Dokolo trip

This past week I got to follow my cousin Leland around and I got to experience the ministry that he helps run. Every minute of it was mentally exhausting, but it wasn’t an unpleasant exhaustion. I’m in a culture that I’m not used to seeing especially smell, sound, and even behavior on a regular basis. I went to a village in Dokolo this weekend with Leland and some of the people he works with in the ministry. The purpose going to the village was to share a method of how to lead a bible study with pastors and families. Then they could spread to their village about the bible study.

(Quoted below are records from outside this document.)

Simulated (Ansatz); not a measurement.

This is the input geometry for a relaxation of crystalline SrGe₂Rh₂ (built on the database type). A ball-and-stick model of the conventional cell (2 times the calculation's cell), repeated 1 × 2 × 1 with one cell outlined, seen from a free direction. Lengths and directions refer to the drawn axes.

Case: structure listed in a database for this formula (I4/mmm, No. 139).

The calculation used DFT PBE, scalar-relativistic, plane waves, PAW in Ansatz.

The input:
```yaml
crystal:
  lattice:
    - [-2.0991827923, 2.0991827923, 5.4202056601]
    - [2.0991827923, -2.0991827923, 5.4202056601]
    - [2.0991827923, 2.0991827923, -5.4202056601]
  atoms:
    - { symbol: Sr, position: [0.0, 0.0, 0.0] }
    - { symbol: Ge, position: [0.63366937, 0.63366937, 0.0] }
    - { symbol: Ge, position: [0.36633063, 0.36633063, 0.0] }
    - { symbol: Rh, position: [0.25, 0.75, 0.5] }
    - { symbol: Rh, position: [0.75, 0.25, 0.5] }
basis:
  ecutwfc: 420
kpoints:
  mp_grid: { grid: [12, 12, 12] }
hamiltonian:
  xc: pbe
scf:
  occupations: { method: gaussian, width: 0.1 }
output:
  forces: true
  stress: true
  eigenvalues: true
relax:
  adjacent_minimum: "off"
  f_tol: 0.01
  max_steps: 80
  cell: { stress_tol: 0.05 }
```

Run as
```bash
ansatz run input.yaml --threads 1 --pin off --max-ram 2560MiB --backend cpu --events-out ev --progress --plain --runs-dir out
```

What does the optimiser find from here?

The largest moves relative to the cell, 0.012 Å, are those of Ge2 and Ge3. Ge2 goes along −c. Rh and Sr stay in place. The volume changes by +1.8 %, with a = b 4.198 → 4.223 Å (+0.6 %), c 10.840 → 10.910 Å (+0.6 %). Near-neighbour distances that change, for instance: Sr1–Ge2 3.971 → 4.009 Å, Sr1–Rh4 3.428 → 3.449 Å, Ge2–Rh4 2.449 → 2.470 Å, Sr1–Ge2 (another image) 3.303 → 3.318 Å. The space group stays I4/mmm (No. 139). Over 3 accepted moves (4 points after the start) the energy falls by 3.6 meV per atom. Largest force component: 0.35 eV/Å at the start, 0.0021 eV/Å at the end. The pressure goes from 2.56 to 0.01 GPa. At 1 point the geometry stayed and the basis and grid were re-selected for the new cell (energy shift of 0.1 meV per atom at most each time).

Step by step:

The village we went to was in the bush of Uganda away from the trading centers. When we got there no one had showed up at the church and people were supposed to be there when we got there. We waited for everyone to show up but while we were waiting I had some cultural experiences! The village served us breakfast. They served us sweet potatoes and tea. The sweet potatoes they served don’t look like the ones in the U.S.; they look like potatoes but imagine them sweet.

In Uganda if you see two men or women holding hands in public it does not mean they are together. It’s just saying that they are great friends in that friendship and/or if they want to talk about something with that person they hold hands. It is very rude to take your hand away from the person trying to hold your hand when they want to talk to you. A girl who was between 17 to 19 years old shook my hand but she didn’t let go of it. At that moment, I did not know exactly what was happening. After she asked me to go on a walk with her. Well after a minute into our walk we were a good distance from the village. All I could think about was “I’m holding hands with a girl and I’m getting farther and farther away from the village.” I was thankful that Leland called me so I had an excuse to go back to the village. But she wanted to buy sweets for me, which is a big deal because she was buying me something instead of me. I got back to the village and they already started so I went inside and sat down.

Leland and JP took turns talking about the purpose of the Discovery Bible Study and how to use it. After they finished talking, they made bible study groups so we could help them understand the study. It was frustrating at times because I felt like we weren’t going anywhere with the study. People would be too scared to say the wrong thing, they wouldn’t stay on the passage we were discussing, or they didn’t have an answer of their own but what they had heard before. They would say truths about God, but they would say it out of context and it wouldn’t be related to the passage we read.

The language barrier was a tough because Leland nor I knew if the people in our group were translating what we wanted them to translate. At one point, we had a four-way translation, which was funny (including my cousin translating English to American for me). After the study, we had lunch around 3:00 pm and they served us posho, sweet potatoes, chicken (one that they killed that day), cow peas. Which it doesn’t look very appetizing but the taste was great. We left for the hotel when we were done eating and all of us were exhausted so we relaxed for the rest of the time. The next day was more bible studies but with other people leading the study.

Posho which is the white stuff, cow peas which looks like beans, sweet potato, and chicken and this was for lunch.
G-nuts the full name is ground nuts but that’s before they are roasted but in the United States they are called peanuts.
white ants, they just roasted them and I didn’t try it because it would of made my stomach upset.
This is Leland talking and that’s the church building
This is what breakfast looks like to them, which consist of sweet potato's ,tea, and then sim sim which is the brown stuff in the pot; its really similar to peanut butter that’s how I would explain it but less sweet. At every meal someones pours water on your hands and that’s how you wash your hands. That’s why you see a bucket of water on the table.
I was helping make G-nut paste and they put white ants in there
This is what the houses looked like in the village, its one room with either mats or mattresses to sleep on. All their building are made out of mud
In this village they have a different hut for cooking and this lady is making posho
This was the second day and what we had for lunch. So there’s posho, beef ( which it was really tender and soft!), G-nut paste with white ants, sweet potato, lentils, and the brown stuff that looks like bread is millet bread, which wasn’t the same consistency of bread we know.
Since we were guest in the village, they would have a table for us and it had our food on it. That much food for four people… that’s a lot of food!